Consider the special block matrix
$$A = \begin{pmatrix} T & l \\l^*& S \end{pmatrix},$$ where we assume that each entry is invertible and $l$ and $l^*$ denote a scalar (and its complex conjugate) times the identity, whereas $T$ and $S$ are full matrices of equal size.
Is there a simple formula for the matrix inverse $A^{-1}?$ I am aware there are general formulas for block matrix inverses, but I thought in this case, things should simplify?

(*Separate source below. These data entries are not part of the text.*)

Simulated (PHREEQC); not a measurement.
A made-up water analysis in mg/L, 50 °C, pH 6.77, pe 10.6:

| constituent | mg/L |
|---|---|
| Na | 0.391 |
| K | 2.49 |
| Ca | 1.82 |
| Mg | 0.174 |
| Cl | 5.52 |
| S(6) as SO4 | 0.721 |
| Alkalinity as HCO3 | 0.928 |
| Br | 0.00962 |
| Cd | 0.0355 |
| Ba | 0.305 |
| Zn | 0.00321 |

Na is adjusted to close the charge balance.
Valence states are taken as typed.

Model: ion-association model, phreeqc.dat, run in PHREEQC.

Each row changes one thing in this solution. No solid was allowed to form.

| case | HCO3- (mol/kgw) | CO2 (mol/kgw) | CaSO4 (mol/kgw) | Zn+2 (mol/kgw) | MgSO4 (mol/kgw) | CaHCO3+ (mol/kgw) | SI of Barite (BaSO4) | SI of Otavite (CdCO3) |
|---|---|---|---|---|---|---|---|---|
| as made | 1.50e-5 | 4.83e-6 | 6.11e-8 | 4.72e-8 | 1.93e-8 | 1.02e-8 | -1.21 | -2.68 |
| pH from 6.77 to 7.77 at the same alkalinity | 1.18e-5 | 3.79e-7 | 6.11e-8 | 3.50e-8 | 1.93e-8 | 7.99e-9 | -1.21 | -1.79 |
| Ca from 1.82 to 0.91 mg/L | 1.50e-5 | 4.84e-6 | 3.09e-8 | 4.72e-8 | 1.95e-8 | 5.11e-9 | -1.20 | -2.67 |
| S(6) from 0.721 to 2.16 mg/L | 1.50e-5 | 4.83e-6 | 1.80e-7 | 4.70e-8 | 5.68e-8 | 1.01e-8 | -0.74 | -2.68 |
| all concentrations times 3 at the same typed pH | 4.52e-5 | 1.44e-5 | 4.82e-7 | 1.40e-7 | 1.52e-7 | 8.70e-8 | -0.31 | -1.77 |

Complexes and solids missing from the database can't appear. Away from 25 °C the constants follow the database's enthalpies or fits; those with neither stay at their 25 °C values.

Please let me know if you have any questions.
Best Answer
Applying the block-inversion formula linked in the comments, we have $$ \pmatrix{\mathbf{A}^{-1}+\mathbf{A}^{-1}\mathbf{B}(\mathbf{D}-\mathbf{CA}^{-1}\mathbf{B})^{-1}\mathbf{CA}^{-1} & -\mathbf{A}^{-1}\mathbf{B}(\mathbf{D}-\mathbf{CA}^{-1}\mathbf{B})^{-1} \\ -(\mathbf{D}-\mathbf{CA}^{-1}\mathbf{B})^{-1}\mathbf{CA}^{-1} & (\mathbf{D}-\mathbf{CA}^{-1}\mathbf{B})^{-1}} = \\ \pmatrix{T^{-1}+|l|^2T^{-1}(S-|l|^2T^{-1})^{-1}T^{-1} & -l\,T^{-1}(S-|l|^2 T^{-1})^{-1} \\ -l^*(S-|l|^2 T^{-1})^{-1}T^{-1} & (S-|l|^2T^{-1})^{-1}} = \\ \pmatrix{T^{-1}[1+|l|^2(TS-|l|^2)^{-1}] & -l\,(ST-|l|^2 )^{-1} \\ -l^*(TS-|l|^2 )^{-1} & T(ST-|l|^2)^{-1}} $$